There is no level of experience or intelligence where we cease to make mistakes. The simpler the mistake the harder we kick ourselves. The good news is that the simple mistakes often have a simple means of ensuring that we do not make the same mistake again.
I saw a Tweet from someone kicking themselves for committing a large file to their git repository. An easy mistake to make, a bit clunky to fix but very easy to prevent. This is where the pre-commit tool is useful.
What is the pre-commit tool?
At its most basic it is a tool that runs various linters, code formatters and file checkers using git hooks. Git hooks are scripts you wish to run before (pre) or after (post) you carry out some Git action. In this case, before we git commit, hence the name pre-commit. When you try to do a git commit, if your files fail the checks you have configured, then your commit will be rejected.
Look at the list of supported hooks on the pre-commit website. There are a huge number covering most of the languages and many of the day-to-day file formats that a data engineer is likely to use.
- Docker
- File format validation (JSON, TOML, XML, YAML)
- Python
- R
- SQL
- Terraform
Why use pre-commit?
Many of the code quality checks you would want in a CI/CD pipeline have either an equivalent hook to allow you to run those checks locally. In some cases, the CI/CD pipeline uses the same hook. This means that before your code is submitted to your CI/CD pipeline you know that it is unlikely to fail for linting or code quality rules. I say "unlikely" because, for those tools where we can tweak the configuration, we must make sure that both our local and CI/CD configuration has the same settings.
My work computer is an M1 MacBook which is the most powerful work machine I have ever had. It easily outperforms the servers used to run CI/CD pipelines. If your pipeline is in the cloud then a CI/CD run will cost you money. This can be direct run cost or the cost of lost time when work is queueing up in the CI/CD pipeline. It can be frustrating to have to wait only to find that either your run fails or you were queued up behind something that took ages only to eventually fail. If a CI/CD pipeline run fails then whatever broke it will have to be fixed and will have to queue up to run again. So briefly the reasons for using pre-commit are as follows:-
- Speed
- Cost saving
- Consistency
- Quality enforcement
- Security best practice detection
Getting started with pre-commit
After following the installation instructions you will have to create a file called .pre-commit-config.yaml. This tells the tool where to get git hooks from and which hooks you wish to use.

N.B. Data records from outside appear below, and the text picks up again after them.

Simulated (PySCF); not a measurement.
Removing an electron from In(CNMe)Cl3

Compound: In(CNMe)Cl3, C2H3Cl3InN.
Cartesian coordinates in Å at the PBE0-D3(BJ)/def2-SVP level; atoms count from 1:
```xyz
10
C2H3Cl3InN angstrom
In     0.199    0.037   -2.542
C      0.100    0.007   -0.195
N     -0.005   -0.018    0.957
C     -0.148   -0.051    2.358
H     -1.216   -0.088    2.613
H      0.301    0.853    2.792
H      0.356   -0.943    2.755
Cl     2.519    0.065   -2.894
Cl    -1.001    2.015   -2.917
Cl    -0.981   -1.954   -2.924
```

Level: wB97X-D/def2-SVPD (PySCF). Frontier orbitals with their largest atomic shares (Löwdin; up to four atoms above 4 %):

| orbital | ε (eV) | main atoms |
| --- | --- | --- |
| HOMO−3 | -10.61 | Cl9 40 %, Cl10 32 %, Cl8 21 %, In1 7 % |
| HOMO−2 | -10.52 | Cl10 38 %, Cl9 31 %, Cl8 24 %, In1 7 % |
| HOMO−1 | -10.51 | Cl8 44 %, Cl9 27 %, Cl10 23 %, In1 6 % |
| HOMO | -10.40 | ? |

As I mentioned earlier, I work on a MacBook so the Windows equivalent commands will be similar but with some differences. Fortunately the Windows Linux Subsystem will give you a near identical experience.
The tool allows you to generate a small configuration simply by running the following command.
pre-commit sample-config > .pre-commit-config.yaml
Your .pre-commit-config.yaml file should look similar to the one shown below.
# See https://pre-commit.com for more information # See https://pre-commit.com/hooks.html for more hooks repos: - repo: https://github.com/pre-commit/pre-commit-hooks rev: v3.2.0 hooks: - id: trailing-whitespace - id: end-of-file-fixer - id: check-yaml - id: check-added-large-files
These four hooks do the following
- Remove any trailing whitespace from the end of a line of code
- Ensure that the last character in a file is a new line character
- Make sure that any yaml files are valid yaml
- Enforce a maximum size of 500Kb (the default setting) for the files you try to commit.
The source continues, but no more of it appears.